I seem to be getting some duplicated prodigy outputs from manual ner annotations. Please can you advise?
Performed and saved annotations =3
Exported = 4
The duplicated rows have the same _input_hash and _task_hash and only one span annotated
I have run this 3 times with different examples and different number of annotations, each time clearing the dataset and examples. Out of the 3 times 2 times I have had duplicated output.
I use Postgres to store the data and that is showing the correct number of rows.
Hi! Are you using the same datasets and deleting them, or are you using new dataset names? And which version of Prodigy are you using?
This makes sense, because Prodigy will only ever store an example once. So even if an example with the same hashes is part of two datasets (or the same dataset), it will only have one row in the examples table. To assign it to the dataset(s), it'll then be linked via the links table.
Hi Ines, thank you for coming back to me so promptly.
Prodigy version is 1.8.4
Data sets - same name but as mentioned tables delete each time, prodigy stats recipe showing nill sets and sessions and the duplication is not for every row.
Please let me know if you need to see any more code to replicate.
Thank you
Anna
Could you try upgrading to v1.8.5 and see if the problem still occurs? In v1.8.5, we fixed a two specific dataset and session-related problems (one of which was only introduced in v1.8.4) that could be what's affecting you here.
It looks like precious activity is being cached somewhere even though dataset and example tables are cleared.
How can this be completely cleared?
As mentioned Postgres has the correct number of rows so I can always read myself directly from there. How do I use your database connection recipe to make my own query to the database?
Thanks for the detailed info! It looks like there might be some problem with how Postgres cleans up the examples and links. Internally, each example is only stored once in the "Example" table. One example can be part of more than one dataset and the "Link" table stores the example → dataset mapping.
How many links do you see in the "Link" table? What might be happening here is that there are only 5 examples, which are linked to the dataset multiple times. And maybe the links somehow got out-of-sync, so they're not cleaned up correctly. It's a bit confusing, because we're not doing anything special in Prodigy – we're mostly calling into peewee (see prodigy/components/db.py for the implementation).
Here's a simple example of how to connect to the DB in Python (you can find more details in your PRODIGY_README.html). I suspect that this will also return the wrong number of examples, since this is what Prodigy calls under the hood.
from prodigy.components.db import connect
db = connect()
examples = db.get_dataset("nb_workspace_1")

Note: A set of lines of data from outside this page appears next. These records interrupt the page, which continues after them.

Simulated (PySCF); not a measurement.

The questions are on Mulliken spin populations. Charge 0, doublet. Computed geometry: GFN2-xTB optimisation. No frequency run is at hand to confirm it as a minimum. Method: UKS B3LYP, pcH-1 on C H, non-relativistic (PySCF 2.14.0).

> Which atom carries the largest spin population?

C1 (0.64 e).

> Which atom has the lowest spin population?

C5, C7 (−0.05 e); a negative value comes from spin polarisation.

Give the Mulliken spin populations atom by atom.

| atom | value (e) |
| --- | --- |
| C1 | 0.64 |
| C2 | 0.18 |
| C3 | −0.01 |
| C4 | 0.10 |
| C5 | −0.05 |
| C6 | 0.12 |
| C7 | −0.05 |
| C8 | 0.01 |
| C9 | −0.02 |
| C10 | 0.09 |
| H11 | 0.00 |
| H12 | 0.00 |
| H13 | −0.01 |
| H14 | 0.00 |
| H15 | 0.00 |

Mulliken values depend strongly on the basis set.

There seems to be way to many dataset_id per example in the Links table which I expact have just built up over time.
I order to start from scratch, should I be deleting dataset, example and link tables? Are there any other tables I should be clearing?
Okay, so I think this might have been the problem then. Also, if you remove an example from the Example table manually and don't also remove the link from the Link table, it's possible to end up with out-of-sync examples like that.
Yes, the only tables Prodigy uses and creates are Dataset, Example and Link.